Serious situation for schools
Published 4:53 pm Wednesday, December 17, 2008
How do you tackle a $1.8 million dollar problem? The question now stands before Superintendent Mike Looney and Butler County Schools following Gov. Bob Riley’s declaration of proration on Monday.
Riley’s announcement from Montgomery effectively cut state education funding by 9 percent, leaving Looney and the Butler County Board of Education looking for ways to do without the funds budgeted for this fiscal year.
Riley has since delivered a message of optimism, reminding a Birmingham area chamber of commerce that the cuts were “not going to be a catastrophe.”
While the situation doesn’t call for panic, it is serious.
In the coming weeks, Butler County Schools will “take a pencil to everything,” Looney said, which could mean even pencils themselves wind up on the chopping block.
Among the items to be scrutinized — and under these circumstances Looney said nothing is off limits — are textbooks, professional development programs, library enhancements and technology.
Looney has been hard at work turning over every stone, including those in his own office.
He just can’t picture himself driving a gassed-up car funded by a school board that can’t afford to put paper in its classrooms.
So when Looney presents his plan to the board in January, he’ll recommend he be required to use his personal vehicle, even when on official business.
It’s one of many concessions the school system will have to consider.
Unfortunately, funding now becomes an even greater obstacle for a district facing its fair share of challenges.

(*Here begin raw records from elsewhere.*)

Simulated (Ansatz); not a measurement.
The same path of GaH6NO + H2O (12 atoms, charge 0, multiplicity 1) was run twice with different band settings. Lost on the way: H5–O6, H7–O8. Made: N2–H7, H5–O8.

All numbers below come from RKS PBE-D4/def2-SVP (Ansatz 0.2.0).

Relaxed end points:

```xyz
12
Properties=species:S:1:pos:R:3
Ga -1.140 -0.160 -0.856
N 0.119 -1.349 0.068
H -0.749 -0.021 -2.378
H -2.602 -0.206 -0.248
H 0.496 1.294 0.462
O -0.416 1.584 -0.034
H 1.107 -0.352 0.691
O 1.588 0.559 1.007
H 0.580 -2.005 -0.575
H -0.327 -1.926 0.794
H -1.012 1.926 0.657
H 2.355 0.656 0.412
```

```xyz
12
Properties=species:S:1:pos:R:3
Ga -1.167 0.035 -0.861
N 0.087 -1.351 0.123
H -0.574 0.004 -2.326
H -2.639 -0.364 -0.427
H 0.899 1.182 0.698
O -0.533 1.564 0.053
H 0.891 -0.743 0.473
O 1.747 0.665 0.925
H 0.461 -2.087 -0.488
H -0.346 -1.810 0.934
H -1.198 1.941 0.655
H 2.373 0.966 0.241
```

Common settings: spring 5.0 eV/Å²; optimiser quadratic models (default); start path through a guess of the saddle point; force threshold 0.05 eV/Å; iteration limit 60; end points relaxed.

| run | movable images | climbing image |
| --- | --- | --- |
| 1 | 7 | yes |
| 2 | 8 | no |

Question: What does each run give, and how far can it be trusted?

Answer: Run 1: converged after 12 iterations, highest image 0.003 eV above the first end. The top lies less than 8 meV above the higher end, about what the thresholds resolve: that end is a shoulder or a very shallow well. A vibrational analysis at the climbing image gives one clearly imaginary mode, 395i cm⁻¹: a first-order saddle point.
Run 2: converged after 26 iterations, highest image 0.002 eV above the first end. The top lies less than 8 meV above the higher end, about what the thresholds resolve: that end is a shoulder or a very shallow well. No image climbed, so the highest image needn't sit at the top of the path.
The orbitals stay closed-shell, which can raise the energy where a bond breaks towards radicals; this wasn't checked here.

Fortunately, it has leadership like Looney and a board of education with the good sense to keep a reserve of more than $2 million.
The emergency fund won’t solve the district’s problems — depleting the fund would leave the system in a vulnerable position in the coming fiscal year, expected to be just as challenging — but it does point to a school system that’s shown fiscal responsibility.
And now more than ever, that’s exactly what we need.